In an intriguing post, Stirling Newberry suggests that Reaganism set in motion basic economic and geographic forces that have led to a “self-inflicted recession” and shaped the demise of the conservative movement.
[T]he epicenters of that “Reagan Democrat” revolt are now the areas that are hardest hit by the present depression: California, the Upper Midwest, and the Sunbelt South. This is not an accident …
The only places that are doing well in the Republican universe are those strongly associated with mining, plus Republican metro centers such as Phoenix and Salt Lake City, which are the recipients of the labor draining from the rest of the Republican heartland. Resource extraction is the only bright spot in the Republican world …
The Bush boom produced a moment where it seemed like the producers of Residential Real Estate, the back bone of the Republican donating and agitating base, were finally at their pinnacle. Truck Dealers, Home Builders, Real Estate Agents, and the Small Business class that catered to the people who lived in the “boomburgs” saw rapid increases in employment, wages, and social power. They had the money and the confidence to try to press their social agenda on the rest of the country. It was, of course, doomed to failure; since none of these people made anything that could be exported; or if they did, it came at the costs of increased imports that counter-balanced them.



May 25th, 2009 at 9:43 pm
Actually, according to today’s NY Times Obama carried Salt Lake City. Provo, Ogden & rural areas are still Republican.
May 26th, 2009 at 8:56 am
It was, of course, doomed to failure; since none of these people made anything that could be exported; or if they did, it came at the costs of increased imports that counter-balanced them.

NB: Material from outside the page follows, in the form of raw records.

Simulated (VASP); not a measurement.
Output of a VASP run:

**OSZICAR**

That’s a weird standard. Isn’t that just some variation of classical mercantile economics, refuted by Ricardo 200 years ago?
May 26th, 2009 at 3:20 pm
Land based inflation, while wide spread, looks to be particularly acute in blue areas of the map. The real cause of the current economic conflagration is the embrace of Neo-Keynesianism by both parties. We are now in the inevitable bust phase of the business cycle. The conservative retrenchment, although much deserved, owes much more to the current bust as well as their misadventures in Mesopotamia.